Getting Started

Getting Started with DataStax Bulk Loader.

To help you get started, this topic describes the key features of DataStax Bulk Loader and its dsbulk command.

Prerequisites

Obtain the following information and resources:

Key features

Procedure

Simple loading without configuration file

  1. Loading CSV or JSON data with a dsbulk load command:

    Specify two hosts (initial contact points) that belong to the desired cluster and load from a local file export.csv with headers into keyspace ks1 and table table1:

    dsbulk load -url export.csv -k ks1 -t table1 -h '10.200.1.3, 10.200.1.4' -header true
    url can designate the path to a resource, such as a local file, or a web URL from which to read/write data.
    Specify an external source of data, as well as a port for the cluster hosts:
    dsbulk load -url https://svr/data/export.csv -k ks1 -t table1 -h '10.200.1.3, 10.200.1.4' -port 9876
    Specify a file that contains a list of multiple, well-formed URLs for the CSV or JSON data files to load:
    dsbulk load --connector.json.urlfile "my/local/multiple-input-data-urls.txt" -k ks1 -t table1 -h '10.200.1.3'

    Load CSV data from stdin as it is generated from a loading script generate_data. The data is loaded to the keyspace ks1 and table table1 in a cluster with a localhost contact point (default if no hosts are defined). By default if not specified, the field names are read from a header row in the input file.

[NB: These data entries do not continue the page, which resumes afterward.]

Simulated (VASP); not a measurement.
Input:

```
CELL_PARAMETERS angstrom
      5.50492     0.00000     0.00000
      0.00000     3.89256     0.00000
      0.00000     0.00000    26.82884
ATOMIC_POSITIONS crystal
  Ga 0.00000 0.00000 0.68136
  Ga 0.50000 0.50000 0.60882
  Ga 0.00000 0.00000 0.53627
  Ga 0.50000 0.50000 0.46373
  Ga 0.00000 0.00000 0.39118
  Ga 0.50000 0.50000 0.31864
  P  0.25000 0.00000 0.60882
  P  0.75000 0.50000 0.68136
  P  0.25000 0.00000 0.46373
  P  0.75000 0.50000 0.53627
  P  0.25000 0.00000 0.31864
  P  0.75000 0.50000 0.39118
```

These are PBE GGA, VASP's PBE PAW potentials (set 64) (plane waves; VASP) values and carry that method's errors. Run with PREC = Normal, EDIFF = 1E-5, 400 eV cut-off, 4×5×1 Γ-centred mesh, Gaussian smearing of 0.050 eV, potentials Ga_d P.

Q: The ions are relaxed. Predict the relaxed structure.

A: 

    generate_data | dsbulk load -url stdin:/ -k ks1 -t table1

Simple unloading without configuration file

  1. Unloading CSV data with a dsbulk unload command:
    Specify the external file to write the data to from keyspace ks1 and table table1:
    dsbulk unload -url myData.csv -k ks1 -t table1

Creating a configuration file

  1. The configuration file for setting values for dsbulk are written in a simple format, one option per line:
    ############ MyConfFile.conf ############
    
    dsbulk {
       # The name of the connector to use
       connector.name = "csv"
       # CSV field delimiter
       connector.csv.delimiter = "|"
       # The keyspace to connect to
       schema.keyspace = "myKeyspace"
       # The table to connect to
       schema.table = "myTable"
       # The field-to-column mapping
       schema.mapping = "0=name, 1=age, 2=email" 
       # Auth credentials
       driver.auth.username = "myAccount4"
       driver.auth.password = "dse#r0cks!"
    }
    Tip: Settings in the config file always start with the dsbulk prefix, while on the command line, this prefix must be omitted. To avoid confusion, configuration files are formatted with the following equivalent Human-Optimized Config Object Notation (HOCON) syntax: dsbulk { connector.name = "csv" ... }. For information about HOCON syntax, refer to this specification.
    Important: DataStax recommends specifying username and password credentials in a configuration file, as shown in the example above, instead of on the command line. When done in a configuration file, the credentials are not displayed in subsequent commands such as ps -ef | grep cqlsh.
    To use the configuration file, specify -f filename, where filename is the configuration file:
    dsbulk load -f myConfFile.conf -url export.csv -k ks1 -t table1

Using SSL with dsbulk

  1. To use SSL with dsbulk, first refer to DSE Security docs to set up SSL. While the SSL options can be specified on the command line, using a configuration file is recommended. Also, as explained in the section above, be sure to enclose the configuration options in a dsbulk { … } block:
    dsbulk {
    .
    .
    .
    driver.ssl.keystore.password = "cassandra"
    driver.ssl.keystore.path = "/Users/johndoe/tmp/ssl/keystore.node0"
    driver.ssl.provider = OpenSSL
    driver.ssl.truststore.password = "dse#r0cks!"
    driver.ssl.truststore.path = "/Users/johndoe/tmp/ssl/truststore.node0"
    }
    Tip: Enclose passwords that contain special characters in quotes. Example:
    driver.ssl.truststore.password = "dse#r0cks!"
    The command is:
    dsbulk load -f mySSLFile.conf -url file1.csv -k ks1 -t table1

Printing cluster information

  1. When you enable verbose logging by using --log.verbosity 2 on the dsbulk command, DataStax Bulk Loader prints basic information about the associated cluster. These data points often help when you are investigating any load or unload issues.
    The output log format is:
    Partitioner: name-of-partitioner
    Total number of hosts: number
    DataCenters: list-of-datacenter-names
    Hosts: list-of-hosts, formatted as follows: address, dseVersion, cassandraVersion, dataCenter
    The output is sorted by ascending IP address. If there are more than 100 nodes comprising the cluster, the other nodes are not listed. Instead, DataStax Bulk Loader prints (Other nodes omitted).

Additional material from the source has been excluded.